-Take one cup of water and pour it into a bowl.
-Add two cups of cornstarch.
-Mix it around together for a minute.
You get Oobleck, a non-Newtonian fluid named after a Dr. Seuss book. Oobleck is a strange liquid-solid, akin to silly putty, but far more messy and interesting.
If you pick up Oobleck slowly, it pours off your fingers like water. Stir it around with a slow, steady rhythm, and it looks much like a bowl of milk. It's a runny liquid.
Turn your hand into a fist and punch it, and it immediately hardens. Roll it around swiftly in your hands and fingers, and it stiffly crumbles and rolls into a rigid solid, until it leaves the pressure of your fingers and instantly becomes a liquid again.
When engaged with slow, steady, and smooth movements, Oobleck is malleable and easy to navigate. When engaged with quick, abrupt, forceful changes or stresses, Oobleck offers significant resistance and becomes brittle and inflexible.
Church systems are like Oobleck.
In Leading Up, I wrote about navigating church systems, how each church has a complex life of its own in the same manner of a living organism. Each part affects the other, and each system is unique for every context. Navigating those church systems requires patience, grace, and a smooth and steady leadership.

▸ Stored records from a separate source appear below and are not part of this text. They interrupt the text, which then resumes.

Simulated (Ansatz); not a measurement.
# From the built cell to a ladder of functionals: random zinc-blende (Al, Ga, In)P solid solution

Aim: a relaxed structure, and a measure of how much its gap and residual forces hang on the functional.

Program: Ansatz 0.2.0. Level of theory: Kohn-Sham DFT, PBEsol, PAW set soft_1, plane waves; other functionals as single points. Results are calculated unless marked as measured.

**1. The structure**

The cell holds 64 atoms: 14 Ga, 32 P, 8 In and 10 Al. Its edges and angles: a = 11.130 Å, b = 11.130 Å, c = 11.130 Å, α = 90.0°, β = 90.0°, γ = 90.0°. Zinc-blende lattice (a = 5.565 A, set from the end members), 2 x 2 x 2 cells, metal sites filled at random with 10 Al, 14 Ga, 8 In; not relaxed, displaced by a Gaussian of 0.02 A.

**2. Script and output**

Make abrupt, swift changes and address people with sudden force, and you'll meet a great deal of resistance. Add significant unaddressed stress to people's lives, and they'll be far less open to change.
Make slow, smooth, steady changes, and you'll be met with far more flexibility and a willingness to move. Address people and their stresses with steady rhythms and even tones, and you'll find people more open to change and growth.
Just like Oobleck, it's always a bit messy.
How are you navigating your own church system?